Opinion
March 6, 1928.
INTOXICATING LIQUORS: Sentence — Reduction — Record Required. A sentence for violating the intoxicating liquor statutes will not, on appeal, be reduced, in the absence of a record which shows a substantial reason for such reduction.
Headnote 1: 17 C.J. p. 367.
Appeal from Story District Court. — SHERWOOD A. CLOCK, Judge.
The defendant was prosecuted for, and convicted of, the crime of maintaining a liquor nuisance. Maximum sentence was imposed upon him of imprisonment in the county jail for the period of one year, and a fine of $1,000. The decree specially provided that, if the fine were not paid, the defendant should be confined in the county jail after the expiration of one year, for a period of 300 days. The defendant has appealed. — Affirmed.
Bert B. Welty and Welty Soper, for appellant.
John Fletcher, Attorney-general, and Carl J. Stephens, Assistant Attorney-general, for appellee.
Two grounds of reversal are specified: (1) That the verdict was not sustained by the evidence; (2) That the punishment was excessive.
The evidence was in conflict. The testimony of the witnesses Costello and Young, introduced by the State, was self-contradictory to a marked degree, and in our judgment was entitled to little, if any, credit. But, apart from this testimony, the other evidence, if believed, was clearly sufficient to sustain the verdict.
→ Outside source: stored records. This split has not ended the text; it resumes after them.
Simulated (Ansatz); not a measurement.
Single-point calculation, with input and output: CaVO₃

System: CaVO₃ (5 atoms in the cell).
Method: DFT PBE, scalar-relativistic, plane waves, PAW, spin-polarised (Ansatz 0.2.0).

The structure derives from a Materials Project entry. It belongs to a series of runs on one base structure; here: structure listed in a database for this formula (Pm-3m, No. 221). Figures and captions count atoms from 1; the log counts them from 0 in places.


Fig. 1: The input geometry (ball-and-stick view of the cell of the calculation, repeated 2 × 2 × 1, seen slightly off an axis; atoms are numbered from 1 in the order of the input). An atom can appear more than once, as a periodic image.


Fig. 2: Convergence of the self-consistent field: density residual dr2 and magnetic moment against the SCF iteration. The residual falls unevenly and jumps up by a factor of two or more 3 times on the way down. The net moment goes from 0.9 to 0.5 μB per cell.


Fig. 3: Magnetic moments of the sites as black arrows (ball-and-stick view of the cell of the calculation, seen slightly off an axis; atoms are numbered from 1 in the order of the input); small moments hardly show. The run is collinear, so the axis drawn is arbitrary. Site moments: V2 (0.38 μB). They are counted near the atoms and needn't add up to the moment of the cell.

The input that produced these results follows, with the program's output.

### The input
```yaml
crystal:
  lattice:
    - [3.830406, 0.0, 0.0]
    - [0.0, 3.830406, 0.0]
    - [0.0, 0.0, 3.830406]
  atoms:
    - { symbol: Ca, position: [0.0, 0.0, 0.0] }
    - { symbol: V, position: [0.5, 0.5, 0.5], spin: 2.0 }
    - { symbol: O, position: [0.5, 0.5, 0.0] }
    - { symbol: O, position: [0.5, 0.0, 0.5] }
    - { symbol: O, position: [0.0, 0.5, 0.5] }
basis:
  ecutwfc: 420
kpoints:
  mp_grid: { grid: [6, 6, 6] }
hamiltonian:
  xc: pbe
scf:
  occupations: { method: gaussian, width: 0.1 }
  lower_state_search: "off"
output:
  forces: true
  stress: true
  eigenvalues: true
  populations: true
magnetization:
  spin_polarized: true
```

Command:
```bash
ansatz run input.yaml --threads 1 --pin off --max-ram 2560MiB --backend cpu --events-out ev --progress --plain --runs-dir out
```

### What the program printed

The punishment inflicted was severe, but it was within the provisions of the statute. The statute indicates the clear legislative intent that the crime charged, if proven, shall draw severe penalty. The defendant is the head of a family, and was the renter of a farm, which he had occupied for sixteen years. These circumstances were in his favor. It is manifest that the punishment inflicted will operate upon him with great severity. But it is not our function to palliate such a sentence, unless the record shows some substantial reason for our interfering. The defendant made no showing in the court below for a mitigation of sentence. The record before us, therefore, brings nothing to our attention upon which we could predicate interference. The evidence in support of the conviction is very substantial.
The judgment below is, accordingly, — Affirmed.
STEVENS, C.J., and FAVILLE, KINDIG, and WAGNER, JJ., concur.